Analysis queues (Nurcan)

DDM Operations (Hiro)

  • Reference
  • last meeting(s):
    • FTS 2.2 still not shown to be working well everywhere; checksum support shown to work; improper implementation of shares; lots of things still not understood
    • Thus site services consolidation schedule still up in the air
    • Note logging service at BNL from SS continue to work okay
    • Hiro is running scans on LFCs - be on the lookout for problems
  • this meeting:
    • There was a major problem with delegation with the DQ2 delegation - caused by clock skew. (NTP server was unreachable). Fixed.
    • Tier 3 sites to stop DQ2 site services:
       As we agree, we must consolidate all US T3 DDM related services: DQ2 SS
      and LFC to BNL.   As the first step, I would like to bring all DQ2 SS to
      BNL tomorrow.  Basically, I need to ask you to turn off DQ2 since BNL's
      DQ2 SS will serve your sites.  If you run DQ2 SS serving the following
      sites, please stop your DQ2 (or remove them from your configuration
      OUHEP (is this T3?)
      WISC XYZ
      UTD XYZ
      ILLINOIS XYZ  (done)
      DUKE XYZ (done)
      ANL XYZ (done)
      If you know any other sites, please let me know.
      Please keep your LFC's running.    That will be the second step.
      I would like to do this tomorrow at 12PM US Eastern time.
      If you have any questions, please let me know. 
    • FTS 2.2 news: seems to be stable, there will be throughput tests at CERN; Hiro will test Bestman sites with this deployment. Upgrade at Tier 1's not expected until March(?).
    • DQ2 update at Tier 2s then? Any problem with existing site services? None.
    • LFC updates - Hiro will send an email querying as to which specific version. Sites should update before next year
    • New monitor for DQ2 site services at BNL, integrated into Panda page as well (see "transferring").

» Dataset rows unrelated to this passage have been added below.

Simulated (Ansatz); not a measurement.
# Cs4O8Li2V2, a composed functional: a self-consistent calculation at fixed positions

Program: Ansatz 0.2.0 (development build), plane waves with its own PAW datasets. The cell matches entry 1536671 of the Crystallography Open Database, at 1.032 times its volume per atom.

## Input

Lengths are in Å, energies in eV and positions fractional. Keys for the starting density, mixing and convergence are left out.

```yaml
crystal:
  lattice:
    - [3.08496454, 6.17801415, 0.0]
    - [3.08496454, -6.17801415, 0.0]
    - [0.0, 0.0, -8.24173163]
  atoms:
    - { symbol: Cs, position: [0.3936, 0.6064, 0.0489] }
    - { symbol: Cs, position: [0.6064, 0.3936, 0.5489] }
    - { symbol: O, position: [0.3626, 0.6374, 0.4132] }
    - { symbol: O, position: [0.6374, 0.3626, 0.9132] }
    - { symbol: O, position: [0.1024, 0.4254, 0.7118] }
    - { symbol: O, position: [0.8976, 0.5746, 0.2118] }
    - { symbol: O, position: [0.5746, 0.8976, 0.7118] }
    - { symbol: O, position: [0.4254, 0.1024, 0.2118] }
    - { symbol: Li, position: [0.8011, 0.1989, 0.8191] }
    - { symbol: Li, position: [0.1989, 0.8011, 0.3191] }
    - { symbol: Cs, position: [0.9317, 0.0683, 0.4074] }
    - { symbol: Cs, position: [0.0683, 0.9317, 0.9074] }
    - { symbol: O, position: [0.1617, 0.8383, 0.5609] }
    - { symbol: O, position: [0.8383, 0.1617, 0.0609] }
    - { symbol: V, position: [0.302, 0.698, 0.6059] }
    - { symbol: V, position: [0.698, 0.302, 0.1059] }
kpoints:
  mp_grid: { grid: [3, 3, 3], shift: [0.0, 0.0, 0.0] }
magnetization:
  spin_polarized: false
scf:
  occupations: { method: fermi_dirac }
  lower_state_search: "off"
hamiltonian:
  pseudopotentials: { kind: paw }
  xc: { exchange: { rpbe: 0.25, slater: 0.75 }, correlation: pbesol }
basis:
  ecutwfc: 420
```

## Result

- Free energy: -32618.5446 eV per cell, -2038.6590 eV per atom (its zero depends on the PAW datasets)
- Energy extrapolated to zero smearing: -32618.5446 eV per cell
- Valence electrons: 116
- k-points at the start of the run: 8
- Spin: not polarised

Conditions data access from Tier 2, Tier 3 (Fred, John DeStefano)

  • Reference
  • last week
    • Fred spent some time revising the SquidTier2 page
    • Checked squid version at all Tier 2 sites
    • Please send any documentation problems to John or Fred
    • Two environmental vars to be set at each site - squid-frontier variable; one for xml file location for pool conditions files; This still needs a standardization for these two variables; also caching of over-subscribed conditions file (not sure how serious this is). This is similar to the issue for dbRelease file (though it gets staged by the pilot). Athena is using remote IO since the file is never staged (thus pcache does not apply).
    • All sites need send their Squid url to John DeStefano at BNL.
    • Fred, Xin, and Alessandro working to finalize the installation of PFC.
  • this week
    • Two working Frontier launch pads in North America w/ cache consistency checks enabled (BNL, Triumf).
    • New validated squid at BU - all looks okay.
    • Need to setup a failover system if the local squid fails, or if launch pad goes down fail over to Triumf; ACLs need to be adjusted.
    • Discussion about which variables to use for enabling Frontier access at the site. The ATLAS setup script presumably does this automatically. Fred will follow-up w/ Alessandro and Xin.
    • Are the install instructions up to date with the new setup for failover? Not yet.
    • Fred: attempting to get conditions pool files copied / updated at Tier 2s. Also PFCs in place using Alessandro's script needs to be tested. Xin: Rod Walker will put frontier information for US sites into ToA.
    • Discussion of Athena access to conditions data via direct reading versus direct copy. Take up with Richard Hawking.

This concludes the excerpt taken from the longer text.